Yes, I agree with you. Dawkins is here attacking arguments for God's existence rather than putting forward an argument against God's existence, although presumably if all arguments for God's existence are undermined, that in itself is at least an argument for the claim that belief in God is unjustified.
I think the whole "principle of parsimony" thing is greatly overstated, and that both Dawkins and Swinburne are mistaken in assuming that simple explanations are always to be preferred to over complex ones.
That would be like saying the universe is concerned about the scientific method? We are the product of the universe, but yet we are concerned with the scientific method.
People tend to forget that Seth was born in Adam's image. Thus humans are no longer the image of God. Adam had lost God's image as part of his punishment. There is a differentiation between The son's of Adam and the Son's of God. I think the human consensus was that they were angels, but angels cannot have offspring. It would make more sense that the sons of God were created along with Adam. They however were not "divided" into the two sexes like Adam was and they still retained God's image.

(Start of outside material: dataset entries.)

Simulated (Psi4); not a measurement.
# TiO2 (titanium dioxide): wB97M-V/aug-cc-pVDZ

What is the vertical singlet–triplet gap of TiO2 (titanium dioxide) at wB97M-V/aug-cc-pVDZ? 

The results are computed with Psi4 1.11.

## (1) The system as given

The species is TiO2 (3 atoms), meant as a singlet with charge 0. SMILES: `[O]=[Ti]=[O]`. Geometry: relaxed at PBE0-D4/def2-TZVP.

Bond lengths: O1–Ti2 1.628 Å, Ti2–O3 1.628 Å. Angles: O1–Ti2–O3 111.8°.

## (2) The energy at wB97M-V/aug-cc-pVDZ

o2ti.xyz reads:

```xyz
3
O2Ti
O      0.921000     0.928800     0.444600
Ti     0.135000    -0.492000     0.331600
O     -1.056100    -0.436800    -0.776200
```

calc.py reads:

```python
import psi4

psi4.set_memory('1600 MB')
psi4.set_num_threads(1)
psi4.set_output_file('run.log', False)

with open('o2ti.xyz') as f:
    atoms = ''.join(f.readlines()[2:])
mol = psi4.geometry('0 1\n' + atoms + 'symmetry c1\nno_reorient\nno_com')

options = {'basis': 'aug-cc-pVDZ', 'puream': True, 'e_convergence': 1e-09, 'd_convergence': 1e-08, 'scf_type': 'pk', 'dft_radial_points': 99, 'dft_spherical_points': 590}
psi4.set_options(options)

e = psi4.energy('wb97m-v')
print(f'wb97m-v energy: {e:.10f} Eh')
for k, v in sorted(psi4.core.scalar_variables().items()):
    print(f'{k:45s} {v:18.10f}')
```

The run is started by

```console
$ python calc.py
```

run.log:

1 Corinthians 11:7 states that humans are still in the image of God. This is certainly traditional Christian doctrine, according to which Adam lost the likeness of God but not the image. (Or, if you prefer Irenaeus' version, he never attained the likeness at all.)
Has anyone taken a serious academic look at folk theology?
That depends on what you mean by "folk theology". I'm not sure that there's any other other kind. Christian theologians do, I think, try to articulate the beliefs that they think are common to Christians; this is why there's so much talk of fuzzy notions such as "traditions" and "communities", as if every theologian is just a spokesman for a church. I don't know to what degree that picture is true.
Perhaps if you're thinking about examining and analysing the views of non-professional religious people, sociology of religion would be the place to look. An example of this kind of thing is a big project currently being undertaken by the sociologist Elaine Howard Ecklund at Rice University, who is examining the attitudes to religion of scientists in various countries. The idea here is to see whether it is true (as is often supposed) that scientists tend to be less religious than other people, and what scientists themselves think about the relation between science and religion. And it looks at whether scientists tend to be more similar in this regard to other scientists from other cultures, or whether they tend to be more similar to non-scientists from their own culture.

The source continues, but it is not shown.